The Rise of the Machine! (Machine Translation, that is)
By Jonckers,
Localization Provider
http://www.jonckers.com/
Get the List of 4,500+ Translation Agencies Now! No Recurring Membership Fees!
One
of the original anticipated uses of computers was machine
translation. By Machine Translation (MT), we mean the automation
of the translation process. As early as the 1950’s a primitive
experiment of translating sixty Russian sentences into English
was deemed a success and resulted in a period of significant
funding for research which through various ebbs and flows
continues to this day. It was thought that with this new
technology ‘oldstyle’ human translations would soon become
obsolete. However, for several reasons this never happened
and ‘old-style’ translation practices are still dominant
in the localization industry.
The difficulties which restricted the development
of MT are that natural language is essentially still too
complicated to be broken down into a finite rule set. This
is especially true for synonyms (e.g. in an example provided
by Tony Hartley, ‘light’ in English could mean the following
in French: ‘allumer’, ‘lumière’, ‘léger’,
‘clair’) and idioms.
Moreover, even if the software routines
can maintain the meaning they will not be able to deliver
a natural easy reading style. For example take this sentence:
Ces exemples ont
été sélectionnés dans un grand
nombre de sources différentes.
This was translated through a well know
MT application as:
These examples were selected in a great
different number of sources.
This is mostly understandable, but it’s
not attractive or indeed correct English. When translated
by a human it is rendered: “The examples
have been selected from a wide variety of different sources”.

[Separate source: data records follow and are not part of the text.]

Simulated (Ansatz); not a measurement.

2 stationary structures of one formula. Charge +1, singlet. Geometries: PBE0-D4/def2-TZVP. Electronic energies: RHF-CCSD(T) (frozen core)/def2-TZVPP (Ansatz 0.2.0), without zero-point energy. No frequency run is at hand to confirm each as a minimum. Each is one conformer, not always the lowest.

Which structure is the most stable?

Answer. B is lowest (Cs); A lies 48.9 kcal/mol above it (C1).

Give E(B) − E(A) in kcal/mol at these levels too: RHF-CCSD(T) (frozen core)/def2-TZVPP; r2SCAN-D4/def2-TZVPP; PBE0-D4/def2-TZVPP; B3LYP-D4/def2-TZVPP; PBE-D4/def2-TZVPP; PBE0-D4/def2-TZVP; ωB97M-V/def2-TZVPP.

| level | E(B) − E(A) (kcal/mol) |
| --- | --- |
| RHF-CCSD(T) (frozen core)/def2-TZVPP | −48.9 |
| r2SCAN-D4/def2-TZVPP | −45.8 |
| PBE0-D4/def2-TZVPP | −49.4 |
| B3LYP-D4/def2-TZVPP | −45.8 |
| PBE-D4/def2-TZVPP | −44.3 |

However the promise and allure of MT refuses
to disappear and with many positive changes and opportunities
facing the industry at large the stage is once again putting
out a call for MT to be a main player in global content
production. This means that it is also time for the localization
community, buyers and sellers alike, to re-engage in the
technology and understand exactly what application and benefit
can be extracted. If proof of this necessity is needed then
look to TAUS (the Translation Automation User Society) and
it incredibly impressive list of members and you will have
no doubt about why you need to understand the current state
of the technology and its implications.
Why the sudden increase in interest?
The current resurgence in popular interest
is largely due to very good timing. As with many of histories
great shifts in thought and process, a number of different
developments have all come together at once to create opportunity
for all. An overview of the biggest of these factors is
given below:
• to be translated, linked to the growth
in current, and future value of the global marketplace.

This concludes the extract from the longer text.